By Jerome R. Corsi
New York – Emmy Award-winning 3D illustrator and animator Ray Downing of Studio Macbeth, widely known for his 2010 History Channel show and DVD “The Real Face of Jesus,” has produced a new DVD, “Jesus Alive Again: An Easter Meditation.”
The video depicts in startlingly realistic computer animation the story of the passion, death, resurrection and ascension of Jesus Christ, as told through the New Testament Gospels.
“We took all four Gospels of the New Testament and we put them side-by-side to choose the passages necessary to tell the story,” he said. “We track what happened to Jesus through his passion and crucifixion, thorough his resurrection, and through the 40 days after the resurrection when he appeared to the Apostles risen from the dead.”
‘Astounded by the experience’
Downing stressed the importance of taking his Easter meditation story directly from the words of the New Testament evangelists.
“I wanted the words written by Matthew, Mark, Luke and John 2,000 years ago to speak to the people of today through my film, relating directly their experience of seeing Jesus after the resurrection,” Downing said.

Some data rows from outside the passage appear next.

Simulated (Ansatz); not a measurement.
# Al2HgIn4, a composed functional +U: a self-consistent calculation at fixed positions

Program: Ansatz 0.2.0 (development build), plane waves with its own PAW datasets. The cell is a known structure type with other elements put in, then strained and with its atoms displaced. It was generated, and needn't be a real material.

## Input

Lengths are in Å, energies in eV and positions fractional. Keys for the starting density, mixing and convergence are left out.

“I think Matthew, Mark, Luke and John are telling us today exactly what those seeing the risen Jesus saw and why they were astounded by the experience. I’m not sure the evangelists knew fully to make of it, but I’m certain they were telling the truth.”
“What does this do for me?” he asked rhetorically. “The accounts of Matthew, Mark, Luke and John make for me the resurrection of Jesus an empirical event, on the same level as scientific observation,” he said.
“The evangelists 2,000 years ago recorded real events. Those seeing Jesus risen from the dead did not understand, but they had to tell someone what they had experienced. The evangelists wrote down those experiences, directly from those who had first-hand experience seeing and being with the risen Christ.”
To create his new DVD, Downing returned to the techniques he first developed in 2010 to animate the 3D image of the face and body seen in the crucified man in the Shroud of Turin.
The Shroud of Turin bears the full-body, back-and-front image of a crucified man that is said to closely resemble the New Testament description of the passion and death of Christ. The 14-foot cloth long has posed mysteries because of its age and its negative image of a bloodstained and battered man who had been crucified. Some believers claim it to be the miraculous image of Jesus, formed as he rose from the dead.
In a 2010 interview with WND, Downing explained how he used today’s most sophisticated electronic tools and software in a yearlong effort to recreate the face imprint on the Shroud of Turin.
“The presence of 3D information encoded in a 2D image is quite unexpected, as well as unique,” Downing said. “It is as if there is an instruction set inside a picture for building a sculpture.”
“I thought it appropriate this Easter to present the words of the gospel narrative without embellishment or commentary and visualize what the apostles saw using our 3D portrait of Jesus based on the Turin Shroud image,” he said.
He said “Jesus Alive Again” is a film about “the voices of people from 2000 years ago urgently telling us what they saw.”
“These voices offer a direct and unembellished accounting of the first Easter,” Downing said. “We invite the audience to see what the apostles saw, which caused them to believe that Jesus was alive again. It is left entirely to the viewer decide for themselves what to make of this amazing story.”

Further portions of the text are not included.